Public short-circuited
The Department of Energy recently released draft components of the long-awaited Integrated Energy Plan and the Integrated Resource Plan (IRP), which map out energy plans for SA until 2050.
A media briefing on the plans was held on November 22 and the draft reports were published in the Government Gazette on November 25.
By midday on November 28, some important annexures that need investigation to understand how the plans were developed, were still not available on the Department of Energy’s website.
The first public consultation workshop is to take place in Gauteng on Wednesday. People wanting to present at the workshop have to submit their presentation today.
The information available on the energy plans amounts to more than 700 pages of complex documentation.
To meaningfully engage with these documents, public comment needs to pick up the nuance and the detail.
It needs to identify areas of weakness and suggest better alternatives.
This takes time, and this is exactly what the consultation workshop schedule does not allow. Is this acceptable?
While the Department of Energy has effectively had six years to work on these plans, the public now gets less than a week to generate input before the first workshop starts.
The workshops are also planned at a time of year when many people are on holiday or are planning holidays. It is pretty obvious that this schedule was designed to limit meaningful public engagement.

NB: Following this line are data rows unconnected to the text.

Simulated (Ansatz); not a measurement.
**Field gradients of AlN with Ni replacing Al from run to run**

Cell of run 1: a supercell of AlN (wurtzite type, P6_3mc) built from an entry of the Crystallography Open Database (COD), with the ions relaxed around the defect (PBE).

The Cape Town workshop is set for December 13 — the same day the Department of Energy is appearing in the High Court in Cape Town because of dubious process regarding the nuclear procurement programme.
The public deserves fair and appropriate timelines for these consultation workshops.
If the Department of Energy wants to gain any credibility for its planning documents, it must make all the documents available and revise the consultation workshop schedule to start next February at the earliest.